Delicious, buttery, vegan cookies
These cookies are so buttery and flaky, your friends may not believe they are vegan. We recommend making several batches because these go fast.
Yield: 20-24 cookies
- 1 ½ cups plus 2 tablespoons all-purpose flour
- ¼ cup white sesame seeds
- 3 tablespoons coconut sugar
- 1 tablespoon baking powder
- ½ teaspoon sea salt
- ½ cup + 2 tablespoons high-quality olive oil
- ¼ cup ice water, or more if needed
- Preheat oven to 400F.
- Whisk together flour, sesame seeds, sugar, baking powder, and salt.
- In a separate bowl, combine the oil and water. Fold into the flour mixture and stir until just mixed. Do not overwork.
- Turn dough out onto a sheet of parchment paper and cover with another sheet. Roll to a 1/8” thickness.

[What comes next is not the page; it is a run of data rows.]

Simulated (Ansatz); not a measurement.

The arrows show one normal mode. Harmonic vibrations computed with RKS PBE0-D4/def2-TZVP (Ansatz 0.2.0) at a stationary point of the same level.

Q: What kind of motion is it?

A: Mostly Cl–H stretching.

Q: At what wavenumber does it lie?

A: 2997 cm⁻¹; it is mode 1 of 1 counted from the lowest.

- Press out cookies using a 2 1/2” diameter cookie cutter. Using a small spatula, transfer cookies to a parchment-lined baking sheet. Bake until cookies are lightly golden, 10-12 minutes, rotating the sheet halfway through cooking.
Note: Cookies can be served as is, or sandwiched with vanilla ice cream and topped with dark-chocolate sauce.